Flail Mower Let's talk flail mowers

   / Let's talk flail mowers #4,462  
I like the idea of the verge/bank mower even though I don't see needing it right now, but the tractor has only got 1 set of rear remotes. Do the verge mowers not require 2 sets?
 
   / Let's talk flail mowers #4,463  
I like the idea of the verge/bank mower even though I don't see needing it right now, but the tractor has only got 1 set of rear remotes. Do the verge mowers not require 2 sets?

You can get around that with a second control valve plumbed into the single pair of remotes in the second circuit as long as its plumbed properly making sure the flow is plumbed correctly with check valves if needed.
 
   / Let's talk flail mowers #4,464  
So, at 447 pages there is a ton of info here. I have a couple questions that will probably take all day searching to find -

I have an old JD 25 flail. Bought it out of an orchard, tore down, cleaned up and basically rebuilt. I've been using the Y knives. For most stuff its great. I do contract field mowing in the area, so I do see a variety of conditions.

In normal field grass, if its dead I can mow at 3mph (low 4th gear) or better if the terrain isn't too rough. Green I'm 2.5-3mph (low 3rd or low 4th).
However we have a grass (I don't know what its called) that will grow in the low lying areas where water pools, and it grows thick! And the stalks are just tough as nails! Even dead I can overload the mower in low 1st gear. Would heavy scoop style knives work better here? Drawbacks? What are the pro/con to going to this style of knife?
I've had to overdrive the PTO just to get through a patch of this stuff without just blowing the belt. I've found running the PTO at 590 i have the best chance to eat through this stuff.
This brings me to my second question, how tight should the belt be? I have 63hp available and I can't seem to get it to the Flail. It will load up and slip the belt. I've been through 2 belts already this year, 1 very old belt (not surprising) and 1 cheap belt cause that was all I could find in a pinch.
 
   / Let's talk flail mowers #4,465  
So, at 447 pages there is a ton of info here. I have a couple questions that will probably take all day searching to find -

I have an old JD 25 flail. Bought it out of an orchard, tore down, cleaned up and basically rebuilt. I've been using the Y knives. For most stuff its great. I do contract field mowing in the area, so I do see a variety of conditions.
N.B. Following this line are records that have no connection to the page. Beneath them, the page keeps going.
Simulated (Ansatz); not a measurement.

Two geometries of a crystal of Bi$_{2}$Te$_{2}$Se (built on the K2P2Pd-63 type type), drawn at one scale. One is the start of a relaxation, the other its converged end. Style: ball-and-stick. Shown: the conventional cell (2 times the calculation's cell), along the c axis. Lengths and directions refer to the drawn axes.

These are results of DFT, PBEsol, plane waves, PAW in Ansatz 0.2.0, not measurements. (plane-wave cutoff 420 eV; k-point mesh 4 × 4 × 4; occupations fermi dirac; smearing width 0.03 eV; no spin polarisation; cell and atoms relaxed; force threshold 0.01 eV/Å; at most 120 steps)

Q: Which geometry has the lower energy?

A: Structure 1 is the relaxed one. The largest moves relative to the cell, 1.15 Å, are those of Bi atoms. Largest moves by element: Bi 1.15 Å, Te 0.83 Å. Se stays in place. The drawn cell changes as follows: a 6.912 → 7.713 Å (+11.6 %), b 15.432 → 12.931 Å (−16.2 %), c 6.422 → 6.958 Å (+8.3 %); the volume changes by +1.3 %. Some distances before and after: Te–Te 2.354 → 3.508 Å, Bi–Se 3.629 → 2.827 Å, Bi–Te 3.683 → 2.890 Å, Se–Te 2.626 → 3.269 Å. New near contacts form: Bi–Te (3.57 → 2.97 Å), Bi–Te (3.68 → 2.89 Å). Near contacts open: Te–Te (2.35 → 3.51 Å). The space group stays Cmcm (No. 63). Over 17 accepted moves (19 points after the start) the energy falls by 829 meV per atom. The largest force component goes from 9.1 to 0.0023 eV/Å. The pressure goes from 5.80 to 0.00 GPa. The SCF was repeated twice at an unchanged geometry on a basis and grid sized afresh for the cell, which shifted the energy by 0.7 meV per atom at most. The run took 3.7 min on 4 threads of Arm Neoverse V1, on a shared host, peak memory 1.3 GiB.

In normal field grass, if its dead I can mow at 3mph (low 4th gear) or better if the terrain isn't too rough. Green I'm 2.5-3mph (low 3rd or low 4th).
However we have a grass (I don't know what its called) that will grow in the low lying areas where water pools, and it grows thick! And the stalks are just tough as nails! Even dead I can overload the mower in low 1st gear. Would heavy scoop style knives work better here? Drawbacks? What are the pro/con to going to this style of knife?
I've had to overdrive the PTO just to get through a patch of this stuff without just blowing the belt. I've found running the PTO at 590 i have the best chance to eat through this stuff.
This brings me to my second question, how tight should the belt be? I have 63hp available and I can't seem to get it to the Flail. It will load up and slip the belt. I've been through 2 belts already this year, 1 very old belt (not surprising) and 1 cheap belt cause that was all I could find in a pinch.

1) Thick lush grass is difficult for any mower especially a mulching type like a flail. I just slow down for the first pass and then nibble at the edges with less than a full width cut to maintain speed.
2) I'm surprised that you have trouble with 60+hp at PTO even in thick stuff (mine is 30 something). If belts are slipping then they'll burn. I've found that Gates Kevlar belts are good enough to hold up for several seasons and I keep them tight enough that I stall the tractor rather than spin the belts when I get in too deep. Thumb deflection of 1/2" seems to be about right.
 
   / Let's talk flail mowers #4,466  
So, at 447 pages there is a ton of info here. I have a couple questions that will probably take all day searching to find -

I have an old JD 25 flail. Bought it out of an orchard, tore down, cleaned up and basically rebuilt. I've been using the Y knives. For most stuff its great. I do contract field mowing in the area, so I do see a variety of conditions.

In normal field grass, if its dead I can mow at 3mph (low 4th gear) or better if the terrain isn't too rough. Green I'm 2.5-3mph (low 3rd or low 4th).
However we have a grass (I don't know what its called) that will grow in the low lying areas where water pools, and it grows thick! And the stalks are just tough as nails! Even dead I can overload the mower in low 1st gear. Would heavy scoop style knives work better here? Drawbacks? What are the pro/con to going to this style of knife?
I've had to overdrive the PTO just to get through a patch of this stuff without just blowing the belt. I've found running the PTO at 590 i have the best chance to eat through this stuff.
This brings me to my second question, how tight should the belt be? I have 63hp available and I can't seem to get it to the Flail. It will load up and slip the belt. I've been through 2 belts already this year, 1 very old belt (not surprising) and 1 cheap belt cause that was all I could find in a pinch.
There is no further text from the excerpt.